SPC ECHS Geography Teacher Earns The 2020–2021 Graduate College Outstanding Master’s Thesis Award

May 13, 2021

Blake Gandy, a ninth-grade World Geography teacher at St. Philip’s Early College High School, is the recipient of the 2020-2021 Graduate College Outstanding Master’s Thesis Award for the Department of Humanities and Fine Arts at Texas State University, where he graduated with his master’s degree in History last year.

His thesis, "Trouble up the Road:’ Desegregation, Busing, and the National Politics of Resistance in Fort Worth, Texas, 1954-1971", was directed by Dr. Jeffrey Helgeson, Texas State University Associate Professor and Department Chair in the Department of History.

He was recognized by the university for his thesis distinction in April. Read Gandy’s thesis abstract below.


By: Blake Gandy

Focusing on Fort Worth, Texas, between 1954 and 1971, this thesis argues that the Board of Education and many of the city’s white residents actively resisted desegregation by remaking the city’s structures of segregation and the systems of racial inequality they supported. While historians have primarily portrayed Fort Worth as a “moderately” racist community that avoided the excesses of Southern Jim Crow and the infamous “massive resistance” to Brown found in the Deep South, my research revisits the historical record and questions Fort Worth exceptionalism to show how the city fits into the broader history of resistance to desegregation at the state, regional, and national levels. Drawing upon previously unexamined school board minutes, local newspapers, and city ordinances, this thesis reveals how residents of Fort Worth remade school and residential segregation during the ostensible “desegregation era.” In this way, I join with recent scholarship that challenges assumptions of both Southern and American Exceptionalism. Taking a granular view of Fort Worth, which claims a cultural heritage that is at once Southern and Western, allows us to reexamine regional distinctions between North, South, and West, and to recognize the emergence of a truly national politics of resistance to the Black Freedom Struggle.

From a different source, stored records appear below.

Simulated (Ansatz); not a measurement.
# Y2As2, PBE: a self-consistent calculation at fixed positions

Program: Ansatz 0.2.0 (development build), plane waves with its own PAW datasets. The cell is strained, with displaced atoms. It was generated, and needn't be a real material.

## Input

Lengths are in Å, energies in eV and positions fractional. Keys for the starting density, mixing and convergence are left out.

After Brown, school officials and city planners engaged nationally in bureaucratic resistance to desegregation that transformed the very nature of American segregation. In Fort Worth, while delaying compliance with the Supreme Court’s decision in the 1950s and early 1960s, Board members actively manipulated school zoning and helped facilitate the transformation of desegregation from a legal doctrine to geographic reality. Upon adopting a court-mandated desegregation plan in 1963, the Board continued bureaucratic strategies that minimized the scope and slowed the pace of change, leaving the district largely segregated by the early 1970s. The refusal to desegregate for 15 years after Brown resulted in a court-mandated busing plan to overcome the city’s segregated neighborhoods.

City officials’ bureaucratic resistance fostered and drew support from local grassroots movements to preserve segregation. In the aftermath of Brown, Fort Worth residents formed a White Citizens’ Council and engaged in white supremacist defenses of segregation. Although the most egregious examples of explicit segregationism largely faded from acceptable popular discourse during the 1960s, I argue that the politics of moderation and the context of suburban growth laid the groundwork for a subtler structure of white supremacy. Following the lead of local bureaucrats, new conservative political coalitions adapted to defend racial and class hierarchies less through overt appeals to racism and more through the protection of white privilege masquerading as “freedom” and “choice.” By 1971, Fort Worth’s local grassroots resistance to school desegregation embraced the national politics of “antibusing” that carefully avoided explicit racism and employed the “color-blind” language of “neighborhood schools,” “freedom of choice,” and “forced busing.” This “antibusing” movement, and the media that reported on it, obscured the destructive realities of persistent racial segregation in “moderate” Fort Worth. Thus, the “color-blind” conservatism of the 1970s grew out of respectable, yet forceful, reactions against desegregation after Brown.